Early in the week a prominent Australian businessman had a narrow escape when his vehicle was set upon by a stone-throwing mob of youths near the Australian embassy compound. As he accelerated away, one of the attackers fired a sharpened steel arrow from an improvised slingshot. The arrow smashed through a window, narrowly missing his head before piercing a column on the side of the windscreen.
The violence is being accompanied by a growing anti-Australian sentiment, so much so that the Australian Government began pulling people out of the country this week after raising the travel warning.

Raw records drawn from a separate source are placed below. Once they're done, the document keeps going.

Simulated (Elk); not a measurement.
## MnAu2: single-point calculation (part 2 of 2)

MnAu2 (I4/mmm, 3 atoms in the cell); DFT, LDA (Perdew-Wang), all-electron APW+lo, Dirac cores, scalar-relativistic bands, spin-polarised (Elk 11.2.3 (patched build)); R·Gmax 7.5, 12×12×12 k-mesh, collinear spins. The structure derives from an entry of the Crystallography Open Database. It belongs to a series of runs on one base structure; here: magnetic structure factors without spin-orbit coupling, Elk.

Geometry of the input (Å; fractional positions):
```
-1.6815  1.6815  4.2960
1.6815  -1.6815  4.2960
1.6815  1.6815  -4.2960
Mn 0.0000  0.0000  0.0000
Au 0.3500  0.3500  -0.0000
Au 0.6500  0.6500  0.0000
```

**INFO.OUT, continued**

"We strongly advise you not to travel to East Timor at this time because of the volatile security situation and the high risk of violent civil unrest. The situation could deteriorate further without warning. Following recent deaths there is an increasing likelihood that Australians and Australian interests may be specifically targeted," the warning says.
Australians arriving at Darwin airport this week, like Richard Neves, say people are taking extreme precautionary measures in East Timor and are expecting more trouble in coming weeks. The principal of Dili International School, Lyndal Barrett, says the anti-Australian sentiment hit home during the week and she was heading home.
"My local cafe, where I go for pizzas, was stoned [on Monday night] with all East Timorese standing out the front throwing rocks through the doors saying 'Aussies go home, we hate you'," she says. "There have been reports of cars and taxis being pulled over and asked if the occupants are Australian. Just that whole feeling of yes, we hate Australians."
Dili resident Ivo Rangel says the sentiment seems to have grown with the death of two students late last month, shot by Australian soldiers after steel arrows were shot at them. This was compounded by the deaths of five of Reinado's men last weekend during a failed attempt to capture him.
Rangel says he cannot speak for all East Timorese, but he thinks President Xanana Gusmao's orders to crack down on protests have helped reduce the violence, at least for now. He says some people are concerned that police appear to have little control over the gangs that run wild in Dili.
"They were just standing there and watching. I am sure they were probably afraid or scared or they don't have enough police accessories that they can use I don't know. "But in many cases people say the police are just standing and watching," he says.
People see the police cannot stop violence, so they do not trust them, he says, and they feel the local forces, the FFDTL, have more of an impact in stopping the gangs.
American Dili-based aid worker Diane Francisco says it is tough to tell how widespread anti-Australian sentiment is.
"I think in general the people of East Timor are happy to have assistance from the UN and Australian forces to keep law and order and hopefully get things back on track, but they are not the people out demonstrating and throwing rocks," she says.
Deakin University senior lecturer Dr Damien Kingsbury believes most Timorese are still very favourably disposed towards Australians, but people with political agendas are manipulating elements of the community. Political agendas are behind only some of the violence. There are also street and martial arts gangs, with names like Cold Blooded Killers, Provoke me and I'll Smash You and Beaten Black and Blue, and opportunistic violence, like muggings.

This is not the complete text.